I recently met a retired teacher, an intelligent man who, in the course of a conversation, mentioned that he was an atheist. I said nothing, respecting his beliefs (or lack thereof). I wondered at first if he mean "agnostic," then, reflecting on the confidence with which he spoke--and the fact that he was not a listener--I decided, No, he knows the difference, and he has made his choice.
Sam Harris, one of the prominent New Atheists who have published books in the past decade criticizing religion, is a neuroscientist who values reason above all and, while dismissing any notion of God, prefers not to call himself an atheist.

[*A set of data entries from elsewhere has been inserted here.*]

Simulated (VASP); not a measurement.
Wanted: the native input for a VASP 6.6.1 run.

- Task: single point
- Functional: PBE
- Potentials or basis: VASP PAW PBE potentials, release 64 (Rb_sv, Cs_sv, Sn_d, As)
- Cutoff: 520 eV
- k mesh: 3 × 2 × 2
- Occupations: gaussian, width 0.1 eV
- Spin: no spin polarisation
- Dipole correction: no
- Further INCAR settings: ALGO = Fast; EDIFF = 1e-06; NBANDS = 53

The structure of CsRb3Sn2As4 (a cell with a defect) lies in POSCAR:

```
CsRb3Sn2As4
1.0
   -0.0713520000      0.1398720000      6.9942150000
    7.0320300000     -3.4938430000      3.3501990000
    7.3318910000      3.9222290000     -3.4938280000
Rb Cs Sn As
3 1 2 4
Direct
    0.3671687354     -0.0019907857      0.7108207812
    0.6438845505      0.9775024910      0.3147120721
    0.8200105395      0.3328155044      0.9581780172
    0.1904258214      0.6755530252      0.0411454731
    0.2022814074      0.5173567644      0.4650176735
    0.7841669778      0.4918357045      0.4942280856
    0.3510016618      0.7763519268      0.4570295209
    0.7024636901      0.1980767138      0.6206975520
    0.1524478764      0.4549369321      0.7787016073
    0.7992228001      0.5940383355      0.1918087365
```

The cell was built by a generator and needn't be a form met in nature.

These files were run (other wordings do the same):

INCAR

Yet in his latest book, Waking Up: A Guide to Spirituality without Religion, excerpts of which I have read, he seems to have found that reason is not enough to explain the meaning of life and reality. It seems that emotion--that often suspect, "effeminate" entity foreign to the scientific mind--has its place, though Harris would not put it this way. The self-transcendence that he finds in art or nature is not, he insists, irrational. Reason for him is still the dominant player.
Like the Romantic poets of England and the Transcendentalists of the American nineteenth century, and many since, Harris has found satisfaction (happiness?) in some form of transcendence of material reality, independent of religion. Yet he insists on the primacy of reason, and it is reason, divorced from feeling, that keeps him safely among the "atheists," free from what he sees as the corruptions of religion.
At least, Harris is more open and positive than Richard Dawkins, the British author who has become rich and famous attacking God and belief and who is the subject of a recent New Republic article ("The Closed Mind of Richard Dawkins"), which suggests that his atheism has become its own type of narrow religion. For Dawkins, et al, science is unquestionably right and has all the answers there are to understanding man and his world. He would agree with the behaviorist B. F. Skinner, who once said that the goal of science is the destruction of mystery.
To me, as a theist, the loss of mystery--that sense of awe found in the mystical tradition as well as in art that evokes the unknowable and unknown, is tragic. The great poets and writers, following Aristotle, always connect head and heart, always write or create with feeling as well as ideas. And at their best, they evoke the unknowable mysteries of humanity in a way that neuroscience will never rival.
Yet thinkers like Dawkins and Harris find reason and science to be supreme and thus cut themselves off from an essential part of the human experience--the emotional need to be connected to something beyond themselves. As such, they cheat themselves, hoping to find a glimmer of something vaguely "out there" while fearful of believing in God. Their rational arrogance blinds them.
In thinking of Harris, Dawkins, and the atheist I recently talked with, I wonder, What God do they not believe in? The simplistic God "up in the sky" that children learn about? Why don't they read more widely in philosophy (even medieval thought) and see that God is being itself, the "ground of our being," the inescapable presence that's all around and in us? If they would read Teilhard de Chardin and other scientists who have explored the connection between faith and science, maybe they would be more open to a fuller understanding of the Mystery.
In the meantime, some of the new atheists, like a few in California, feeling the need for some community on Sunday mornings, have established "churches" of sorts, where positive thinking is practiced. It may sound absurd for atheists to meet in "churches," but does it not indicate the human need to go beyond the isolated, rational mind and reach out to others? And in reaching out to others, and caring about them, are we not embracing love and thereby affirming that life has purpose and meaning? If so, we can talk about, even believe in God.
That organized religion, included Catholicism, has often failed to articulate an understanding of a loving God is clear from a recently influential book by Walter Kasper on mercy, which is influencing the deliberations among the bishops in Rome this week. Cardinal Kasper writes: Theologians have too often had difficulty making sense of God's compassion: "The proclamation of God who is insensitive to suffering is a reason that God has become alien and finally irrelevant to many."
So it is up to believers to articulate a fuller understanding of the mystery of God as the source of existence and compassion in a way that makes sense to a skeptical world: no easy task!